– Students will participate in a sensory walk to encourage observation and listen skills
– Students will be able to identify their five senses
– Students will interact with the Learning Garden including plants and soil
– Students will be excited to further explore the Learning Garden
Next Generation Science Standards
K.SL.1: Use observations to describe patterns of what plants and animals (including humans) need to survive.
2.LS.4.1: Make observations of plants and animals to compare the diversity of life in different habitats.
Common Core – Math
K.CC.4: Understand the relationship between numbers and quantities; connect counting to cardinality.
Common Core – Language Arts
K.SL.6: Speak audibly and express thoughts, feelings, and ideas clearly.
1.SL.1: Participate in collaborative conversations with diverse partners about grade 1 topics and texts with peers and adults in small and larger groups.
1.SL.6: Produce complete sentences when appropriate to task and situation.
1.SL.4: Describe people, places, things, and events with relevant details, expressing ideas and feelings clearly.
2.SL.1: Participate in collaborative conversations with diverse partners about grade 2 topics and texts with peers and adults in small and larger groups.
Materials and Preparation
Familiarize yourself with the Learning Garden and what is growing
Familiarize yourself with the basics of what plants need to grow LAWN (light, air, water, nutrients)
Identify plants, textures, sounds, etc. that will engage with the student’s senses
In order to survive and thrive, plants, just like humans, have basic needs that must be met. All plants need food, water, a place to live, and optimal temperature to grow and reproduce. These needs can be summarized by the acronym LAWN, light, air, water, and nutrients.
Introduction (5 minutes)
Invite students to gather together in the Learning Garden. Ask them the following questions.

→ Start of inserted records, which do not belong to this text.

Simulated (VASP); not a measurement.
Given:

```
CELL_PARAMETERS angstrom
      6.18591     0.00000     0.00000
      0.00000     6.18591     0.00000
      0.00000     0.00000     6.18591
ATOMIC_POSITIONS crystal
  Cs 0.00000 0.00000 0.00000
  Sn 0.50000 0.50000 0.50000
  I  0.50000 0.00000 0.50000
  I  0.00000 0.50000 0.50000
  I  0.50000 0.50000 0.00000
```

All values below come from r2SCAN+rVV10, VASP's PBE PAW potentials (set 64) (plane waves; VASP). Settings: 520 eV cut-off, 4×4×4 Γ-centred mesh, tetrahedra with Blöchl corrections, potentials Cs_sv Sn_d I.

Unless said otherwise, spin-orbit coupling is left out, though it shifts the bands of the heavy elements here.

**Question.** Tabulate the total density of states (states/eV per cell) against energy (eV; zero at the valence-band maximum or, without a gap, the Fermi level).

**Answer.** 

– Explain that today we are going to our senses to explore the Learning Garden.
Review the 5 senses
Review any additional rules to the Learning Garden. Query students about known bee/wasp sting allergies before going into the field.
Garden Activity (15 minutes)
Walk with your group and surround one garden bed. Ask students to silently explore what is in front of them using their eyes for 15 seconds. Review the following questions and encourage hand raising:
– 1. Who can tell me what colors we see in the garden?
– 2. How many plants do we see growing in the garden?
– 3. What are some ideas of what is growing in front of us?
Walk to the next bed and circle around the bed. Ask students to silently explore what is in front of them using their ears (with their eyes closed) for 15 seconds. Review the following questions and encourage hand raising:
– 1. Who can tell me something loud that they heard?
– 2. Who can tell me something quiet that they heard?
– 3. What would be some good sounds we would like to hear in our garden? (Bees, birds, wind, etc.).
Walk to the next bed and circle around this bed. Ask your students what it means to be gentle and have them gently touch 3 things in front of them (plants, soil, garden bed, etc.). Review the following questions and encourage hand raising:
– 1. Who felt something soft?
– 2. Who felt something rough?
– 3. Who can tell me something else they felt?
Walk to your herb garden. Teach your students how to rub the leaf and smell the scent on their fingers. Have your students very gently rub the leaves of 3 plants in front of them. Review the following questions and encourage hand raising:
– 1. Who smelled something sweet?
– 2. Who smelled something strong?
– 3. Can someone explain what they smelled?
Conclusion (5 minutes)
To finish up, create a circle in an open area away from the Learning Garden. Recap with students that they all used their eyes to see, nose to smell, fingers to feel, and ears to listen.
Ask students: What is the 5th senses that we did not use in the garden today?
Discuss with the students why we will not be using our taste sense today. Students from time to time will be invited to taste things from the Learning Garden, but students should never taste or eat anything from the Learning Garden without their teacher’s permission.
Ask students: What are you looking forward to eating from our garden?